First Sunday of Advent, 29th November

Mark 13:33–37

Jesus said, “Beware, keep alert; for you do not know when the time will come. It is like a man going on a journey, when he leaves home and puts his slaves in charge, each with his work, and commands the doorkeeper to be on the watch. Therefore, keep awake—for you do not know when the master of the house will come, in the evening, or at midnight, or at cockcrow, or at dawn, or else he may find you asleep when he comes suddenly. And what I say to you I say to all: Keep awake.”

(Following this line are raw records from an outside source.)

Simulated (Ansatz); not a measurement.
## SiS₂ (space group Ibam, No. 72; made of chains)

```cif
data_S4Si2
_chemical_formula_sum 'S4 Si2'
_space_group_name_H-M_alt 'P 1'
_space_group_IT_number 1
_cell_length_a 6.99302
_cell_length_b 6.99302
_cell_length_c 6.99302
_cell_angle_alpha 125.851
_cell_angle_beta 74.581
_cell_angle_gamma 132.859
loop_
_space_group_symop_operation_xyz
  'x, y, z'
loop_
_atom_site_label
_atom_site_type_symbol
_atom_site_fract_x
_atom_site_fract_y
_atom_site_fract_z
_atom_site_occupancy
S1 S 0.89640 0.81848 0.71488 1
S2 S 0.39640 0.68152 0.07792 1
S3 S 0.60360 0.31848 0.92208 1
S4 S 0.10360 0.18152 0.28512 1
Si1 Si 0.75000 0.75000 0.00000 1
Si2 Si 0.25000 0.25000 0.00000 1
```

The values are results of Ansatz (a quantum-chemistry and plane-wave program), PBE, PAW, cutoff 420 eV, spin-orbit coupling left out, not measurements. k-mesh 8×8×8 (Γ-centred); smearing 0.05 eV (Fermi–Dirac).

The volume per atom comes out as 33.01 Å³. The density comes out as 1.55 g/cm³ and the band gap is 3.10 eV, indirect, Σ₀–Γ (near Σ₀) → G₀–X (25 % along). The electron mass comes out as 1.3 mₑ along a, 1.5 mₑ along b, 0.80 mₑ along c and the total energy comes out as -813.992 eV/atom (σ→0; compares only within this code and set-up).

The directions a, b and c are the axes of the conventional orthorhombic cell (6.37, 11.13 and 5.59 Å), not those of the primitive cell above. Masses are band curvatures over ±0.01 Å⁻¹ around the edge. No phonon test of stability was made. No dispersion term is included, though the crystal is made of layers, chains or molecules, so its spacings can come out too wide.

The scene of the today’s Gospel reading is set on the slope of Mount Olivet overlooking Jerusalem, where Jesus was sitting there with his four disciples. One of the disciples asked Jesus about when the destruction of Jerusalem and its Temple and the end of the world will happen.
On the first event, Jesus told them, “When you see the desolating sacrilege set up where it ought not to be (let the reader understand), then those in Judea must flee to the mountains” (verse 14) would precede the ruining of the city and the temple. As far as the second event was concerned, Jesus said, “But about that day or hour no one knows, neither the angels in heaven, nor the Son, but only the Father” (verse 32).
The end of the world is known only to God. It is his secret. It will be sudden and unexpected, but Jesus tells us in today’s Gospel that it will not find us unprepared, if we do what he tells us.

Although we don’t know when will the end of the world, or the second coming of Jesus, we do know that for each of us the end of the world is at the moment of our death. As soon I breathe my last I shall have end my stay in this world, I shall enter the new future world that I know exists. However, the moment of my death is also hidden from me. In this uncertainty, when shall I die, of certainty, that one day I shall die, there is a motive for me to repent as soon as possible. If I shall have known when I will die, I may postpone my repentance until the very last moment.

The moment of our death is kept secret from us so that we will see the need for being ever on the alert. Thus, Jesus reminds us, “Beware, keep alert.” Jesus further invites to be alert in the Christian ways. That is to keep his law day by day. He invites us to pray always to honour God in our daily life in public and in private.

To illustrate his points, Jesus tells us a short parable about a man taking a journey and leaving his servants in charge. While, the master is away, the servants must be on the alert and be ready to receive the master when he returns at whichever odd hours. Jesus emphasizes the importance of alertness by ending today’s Gospel with the words: “And what I say to you I say to all: Keep awake.”

The holy season of Advent is the time for us to be watchful in looking into our life and see how we stand before God. The question that we should ask ourselves is: “How would I fare if I were called from this world today?” If we are honest, we would find that we are not well prepared for such an event. However, our God is merciful. He is ever ready to welcome the prodigal son provided the prodigal son returns home.
Therefore, today, the first Sunday of the Advent is the day to return to God because today is the day in which to decide our future eternal state. There may be no tomorrow. May Christmas remind us the second coming of Christ. Amen.